Thursday, 04 August 2011

Avoiding Uniqueness for Performance

Introduction

In my last post, Enforcing Uniqueness for Performance, I showed how using a unique index could speed up equality seeks by around 40%.

Today, I’m going to use the same tables as last time (single bigint column, one table with a non-unique clustered index, and one table with a unique clustered index):

CREATE TABLE dbo.SeekTest
(
    col1 bigint NOT NULL,
);
GO
-- Non-unique clustered index
CREATE CLUSTERED INDEX cx
    ON dbo.SeekTest (col1);
GO
CREATE TABLE dbo.SeekTestUnique
(
    col1 bigint NOT NULL
);
GO
-- Unique clustered index
CREATE UNIQUE CLUSTERED INDEX cuq
    ON dbo.SeekTestUnique (col1);

Test Data

This time, instead of filling the tables with all the numbers from 1 to 5 million, we’ll add just the even numbers from 1 to 10 million. At the risk of stating the obvious, this results in tables with the same number of rows as previously, just no odd numbers:

INSERT dbo.SeekTest WITH (TABLOCKX)
    (col1)
SELECT TOP (5000000)
    col1 = 
        2 * ROW_NUMBER() OVER (
            ORDER BY @@SPID)
FROM 
    master.sys.columns AS C
    CROSS JOIN master.sys.columns AS C2
    CROSS JOIN master.sys.columns AS C3
ORDER BY
    col1;
GO
INSERT dbo.SeekTestUnique WITH (TABLOCKX)
    (col1)
SELECT TOP (5000000)
    col1 = 
        2 * ROW_NUMBER() OVER (
            ORDER BY @@SPID)
FROM 
    master.sys.columns AS C
    CROSS JOIN master.sys.columns AS C2
    CROSS JOIN master.sys.columns AS C3
ORDER BY
    col1;

Non-Unique Index

The test is the same as before: join the test table to itself using a nested loops join, and count the rows returned.

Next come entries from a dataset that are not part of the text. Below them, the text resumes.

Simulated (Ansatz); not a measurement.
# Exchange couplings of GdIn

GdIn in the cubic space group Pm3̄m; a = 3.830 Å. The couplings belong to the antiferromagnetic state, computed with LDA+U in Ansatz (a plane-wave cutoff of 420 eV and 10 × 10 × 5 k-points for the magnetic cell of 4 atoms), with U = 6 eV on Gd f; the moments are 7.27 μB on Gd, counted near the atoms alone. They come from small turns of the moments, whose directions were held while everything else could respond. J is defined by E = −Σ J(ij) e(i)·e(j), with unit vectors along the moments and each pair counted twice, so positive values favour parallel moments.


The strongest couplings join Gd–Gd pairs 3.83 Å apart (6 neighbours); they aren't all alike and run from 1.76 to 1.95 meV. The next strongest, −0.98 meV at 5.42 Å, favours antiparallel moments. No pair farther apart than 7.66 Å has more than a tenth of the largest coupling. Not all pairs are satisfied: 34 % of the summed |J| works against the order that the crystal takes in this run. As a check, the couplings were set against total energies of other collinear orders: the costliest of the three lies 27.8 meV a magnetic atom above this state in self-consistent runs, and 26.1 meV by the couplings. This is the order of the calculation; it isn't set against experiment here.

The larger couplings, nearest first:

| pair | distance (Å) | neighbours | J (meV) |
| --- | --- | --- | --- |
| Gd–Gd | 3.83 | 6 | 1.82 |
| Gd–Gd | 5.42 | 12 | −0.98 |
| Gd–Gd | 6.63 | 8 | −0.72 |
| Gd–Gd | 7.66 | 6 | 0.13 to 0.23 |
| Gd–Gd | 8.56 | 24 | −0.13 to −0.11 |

Don’t be fooled by the simplistic nature of the test; I realize you rarely use loops join to self join all the rows in a table. The point here is to check how long it takes to perform five-million row joins—something that probably happens quite often in most production systems, either as five million lookups into a single very much larger table, or perhaps by running a query that does 50,000 row-joins a hundred times.

Here’s the query:

SELECT 
    COUNT_BIG(*)
FROM dbo.SeekTest AS ST
    WITH (TABLOCK)
JOIN dbo.SeekTest AS ST2
    WITH (TABLOCK)
    ON ST2.col1 = ST.col1
OPTION (MAXDOP 1, LOOP JOIN, FORCE ORDER);

And the ‘actual’ query plan:

Actual plan for non-unique index

I get these performance results:

Table 'SeekTest'.
Scan count 5,000,001,
logical reads 15,969,038, physical reads 0, read-ahead reads 0
CPU time = 9251 ms, elapsed time = 9278 ms.

Notice the 5,000,001 scan count showing that we are performing five million range scans (not singleton seeks). Running this query with all the data in memory uses 9,251ms of CPU time.

Unique Index

We know from last time that we can improve on this result by making the index unique, and performing singleton seeks instead of range scans.

Let’s do that:

SELECT
    COUNT_BIG(*)
FROM dbo.SeekTestUnique AS STU 
    WITH (TABLOCK)
JOIN dbo.SeekTestUnique AS STU2 
    WITH (TABLOCK)
    ON STU2.col1 = STU.col1
OPTION (MAXDOP 1, LOOP JOIN, FORCE ORDER);

The actual execution plan is:

Actual plan for unique index test

The performance results are:

Table 'SeekTestUnique'.
Scan count 1,
logical reads 15,323,030, physical reads 0, read-ahead reads 0
CPU time = 16,005 ms, elapsed time = 16,034 ms.

As expected, the scan count confirms we are now doing singleton seeks, and the CPU time has improved to 16,005ms.

Er, Hang On…

If you think that going from 9,251ms of CPU to 16,005ms of CPU is not exactly an improvement, you’d be right. There’s no typo there, no inadvertent switching of the unique and non-unique examples, and no tricks.

Making the index unique really has slowed down this query by around 70%.

The explanation is so interesting, it deserves a full post of its own, so I will cover that in my next post.

Important

In general, you will want to specify an index as UNIQUE wherever you can. Many queries will benefit from a unique index rather than a non-unique one.

This post is very much to show “it depends” and to set the stage for the next post in this series.